Australian cricket's warring chiefs James Sutherland and Alistair Nicholson have held their most intensive meeting yet in an urgent attempt to end a pay fight that will ultimately have ruinous consequences for both men and their organisations if not resolved quickly.
Amid mounting commercial pressure both externally and internally, ESPNcricinfo has learned that Cricket Australia's (CA) chief executive Sutherland spent more than four hours with his Australian Cricketers Association (ACA) counterpart Nicholson in Melbourne on Tuesday in an effort to find a way forward.
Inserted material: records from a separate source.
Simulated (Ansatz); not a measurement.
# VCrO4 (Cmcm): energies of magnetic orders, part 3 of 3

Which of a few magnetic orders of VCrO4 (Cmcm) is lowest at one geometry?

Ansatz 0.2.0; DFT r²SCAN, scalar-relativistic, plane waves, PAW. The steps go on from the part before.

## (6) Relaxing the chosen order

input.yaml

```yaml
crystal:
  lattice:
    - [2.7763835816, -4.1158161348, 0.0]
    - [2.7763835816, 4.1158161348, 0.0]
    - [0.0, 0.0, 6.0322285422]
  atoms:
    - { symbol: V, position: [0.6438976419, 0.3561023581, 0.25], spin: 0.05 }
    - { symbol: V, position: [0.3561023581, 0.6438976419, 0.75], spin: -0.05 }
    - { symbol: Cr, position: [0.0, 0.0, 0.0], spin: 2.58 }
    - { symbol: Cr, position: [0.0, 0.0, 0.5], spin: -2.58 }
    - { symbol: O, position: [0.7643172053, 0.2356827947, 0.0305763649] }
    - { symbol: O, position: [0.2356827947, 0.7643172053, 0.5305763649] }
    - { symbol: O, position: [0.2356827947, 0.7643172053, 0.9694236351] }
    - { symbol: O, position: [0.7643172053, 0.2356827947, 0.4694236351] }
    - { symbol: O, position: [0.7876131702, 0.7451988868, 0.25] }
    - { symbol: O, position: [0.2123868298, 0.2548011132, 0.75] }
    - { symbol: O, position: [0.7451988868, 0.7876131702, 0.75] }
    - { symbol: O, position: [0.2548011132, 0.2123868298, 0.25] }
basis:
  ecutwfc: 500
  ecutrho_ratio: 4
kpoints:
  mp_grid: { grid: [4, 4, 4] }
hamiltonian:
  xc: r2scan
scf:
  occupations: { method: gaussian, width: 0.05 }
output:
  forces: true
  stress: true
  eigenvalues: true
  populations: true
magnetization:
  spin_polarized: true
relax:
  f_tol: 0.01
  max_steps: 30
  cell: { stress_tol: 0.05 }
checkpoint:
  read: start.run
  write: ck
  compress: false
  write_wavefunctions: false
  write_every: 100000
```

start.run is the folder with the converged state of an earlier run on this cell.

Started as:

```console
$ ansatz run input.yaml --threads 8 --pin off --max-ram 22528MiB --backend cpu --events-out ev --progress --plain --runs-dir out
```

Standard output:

While the meeting did not result in a breakthrough, more CEO-to-CEO talks are planned, and in itself the extensive discussion underlines the dire path Australian cricket is on. CA is presently without sponsors for its international men's team across all formats, with even the likely Test team sponsor Magellan unwilling to put pen to paper until the dispute ends.
The governing body's existing commercial partners such as the Nine Network, KFC, Commonwealth Bank, Bupa and Toyota are growing increasingly anxious about the uncertainty. The car manufacturer in particular was left fuming when it emerged that Mitchell Starc had signed up with a rival Audi dealership in western Sydney - defying the protected sponsorship rights for which Toyota have paid a premium. Other such deals are reportedly in the works.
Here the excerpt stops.